Wednesday, October 26, 2011

Sight see-ers

Not all of those hanging out at the historical, World Heritage sights were human.
There was a wide range of other visitors.

A monkey brought her baby to see the Taj Mahal.

A dog was exploring along the wall of the Agra fort palace.

The monkeys also thought the fort was a good place to hang out,
and to see some of the other tourists.

The parrots liked the artistic carvings around the Qutab Minar.

And the pigeons were checking out the keystone-less arches.

At Fatehpur Sikri, there was a chipmunk who stopped for a snack.

Word is out that sightseeing is a good past time.

Tuesday, October 25, 2011

Monday, October 24, 2011

Motorcycle sea

Delhi: it's a motorcycle sea out there.

Closed on Mondays

The Lotus temple is closed to visitors on Mondays.

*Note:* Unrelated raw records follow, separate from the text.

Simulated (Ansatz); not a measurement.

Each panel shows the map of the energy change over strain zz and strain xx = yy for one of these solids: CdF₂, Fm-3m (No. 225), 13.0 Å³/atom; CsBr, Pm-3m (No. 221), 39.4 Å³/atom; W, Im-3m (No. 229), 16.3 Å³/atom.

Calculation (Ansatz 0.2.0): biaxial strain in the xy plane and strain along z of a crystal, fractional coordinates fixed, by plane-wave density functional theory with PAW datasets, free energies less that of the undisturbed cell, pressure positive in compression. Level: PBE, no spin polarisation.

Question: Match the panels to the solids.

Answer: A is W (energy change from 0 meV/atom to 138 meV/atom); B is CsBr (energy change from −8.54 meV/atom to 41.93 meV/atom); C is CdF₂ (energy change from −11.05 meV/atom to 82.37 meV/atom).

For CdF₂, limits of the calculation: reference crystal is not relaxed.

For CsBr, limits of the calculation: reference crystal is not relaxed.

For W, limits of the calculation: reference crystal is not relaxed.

Please remember this detail or you'll be taking pictures like this: looking for holes in barbed wire and posing on the wrong side of the fence.

Saturday, October 22, 2011

The Qutab

The amazing Qutab Minar.
This 800 year old tower is the tallest--and oldest?--minaret in India.

It is the first example of Muslim architecture within India and, therefore, has some unique qualities.

It combines Hindu and Muslim art and architecture, with its rounded and angled design, its elaborate carvings,
and the combination of wheels (typical in Hindu design) and Koranic verses.

Another unique detail is the lack of keystone in the arches.
The builders making the mosque complex had never themselves seen an arch, only had it described to them. So they did not understand the concept of a keystone for support. Instead they just made the stones the shape they were told to make.
No keystone, yet here stand the arches all these years later.

Something else in the Qutab complex is an iron pillar that has the claim of being a metallurgic mystery: all these centuries later and it is still not rusted.

Yeah, it's a pretty cool place, the Qutab Complex.
Lots of history hangs out there.

Snakes and tourists

I don't see as many snake charmers as you might imagine.
So I did stop to watch when I saw this woman and her husband posing with a cobra and two other snakes the man pulled out of a bag.
Venom removed or not, there was no "charming" music being played and this just seems very brave of them.

Thursday, October 20, 2011

Scratching monuments

Apparently monument scratching is something we need to be concerned about.

I had no idea.

The elephant memorial

What is that tower in the distance?" asks the guide, "Anyone know?"

We squint into the distance and make guesses.
A watch tower.
A minar.
A lighthouse.
A distance marker.

Then I remember the documentary I had seen about Akbar the Great and how he loved elephants.

The story goes that his favorite elephant was buried here, and that the outside of the tower was decorated with hundreds of elephant tusks. Now those tusks are either gone or replaced by stone replicas.

"You're the only one who has ever known the answer," says the guide.

Chalk that up to time well spent on documentaries.

Restorers in Agra

These guys and their bamboo scaffold labor above the heads of thousands of tourists a day.

After they finish with their work for the day, the monkeys come to play on their scaffolding.

I always find restoration work fascinating.
All kinds of restoration: buildings, art, and the restoration of relationships, too.
Restoration keeps things beautiful.

Abandoned city

The abandoned city of Fatehpur Sikri is a fascinating place.
It took about fifteen years to build this massive palace complex and its surrounding fortress. Akbar the Great's entire court was moved here, but then it was abandoned a year after its completion.
Maybe because there wasn't enough water. Maybe because there were wars and world conquering to deal with and there was no more time for playing parcheesi with live, human pieces or carving intricate details in red sandstone.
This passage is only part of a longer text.